When Black Lives Matter marched through downtown Minneapolis this spring to protest the murder of Freddie Gray, a fleet of photographers streamed ahead of the crowd the whole route, shooting backward. Anna Min and Tina Cho did things a little differently. Straddling a scooter laden with 40 pounds of equipment, Cho steered while Min brandished the cameras. The two wove, front to back, in and out of the crowd.
The point, of course, was to capture images from all angles, of many disparate faces in a parade of thousands.

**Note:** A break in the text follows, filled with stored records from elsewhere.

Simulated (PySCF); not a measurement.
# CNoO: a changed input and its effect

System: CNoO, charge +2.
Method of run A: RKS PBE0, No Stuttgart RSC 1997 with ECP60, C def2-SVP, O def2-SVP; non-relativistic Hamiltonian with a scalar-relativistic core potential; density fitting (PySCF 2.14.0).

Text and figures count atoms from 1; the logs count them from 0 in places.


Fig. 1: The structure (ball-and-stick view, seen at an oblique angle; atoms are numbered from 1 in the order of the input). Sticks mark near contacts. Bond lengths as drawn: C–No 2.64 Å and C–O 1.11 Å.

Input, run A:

The documentarian duo say that's the essence of their artistic philosophy, to freeze moments in pursuit of undisturbed truth. They're uniquely positioned to do so, they believe, because they happen to be smack dab at the intersection of everything.
"We see things because of who we are and where we've grown up," Min says. "We're both queer, we're gender nonconforming, and we're immigrants. We see connections beyond black-white, male-female, domestic-foreign, because we're just in the middle. We can go into a lot of these spaces and not cause a ruckus."
Min grew up in Cedar-Riverside. Cho's from the north side of Chicago. A chance meeting of minds at a Twin Cities LGBTQ dance party revealed a mutual zeal for social entrepreneurship, eventual romance, and now a creative partnership where the impulse to snap underrepresented communities always trumps cash.
Min Enterprises Photography, founded in 2010, boasts a rainbow portfolio of large-scale events like Pride, Queertopia, Take Back the Night, marriage amendment rallies, and the National Conference on Creating Change. About 90 percent of the work they do is vastly underpaid, but they do it for grassroots groups that otherwise wouldn't get the same publicity.
"Our clients are people of color, artists, queer and trans groups who don't typically get the press," Cho says. "In our media-saturated culture today, if you don't have pretty photos, people don't pay attention to you."
For now, Min works part-time at the Loft Literary Center, but will be focusing on photography full-time after August. While the Macalester econ grad could make a lot more money doing something else, Min has a dream to train, pay, and equip a pool of young people to pick up cameras in their own communities and cover the news happening all around them. Min believes it all starts with getting art into the press.
"We're missing a lot of things happening in areas where no reporters go unless there's a disaster," Min says. "I think that can be remedied really easily."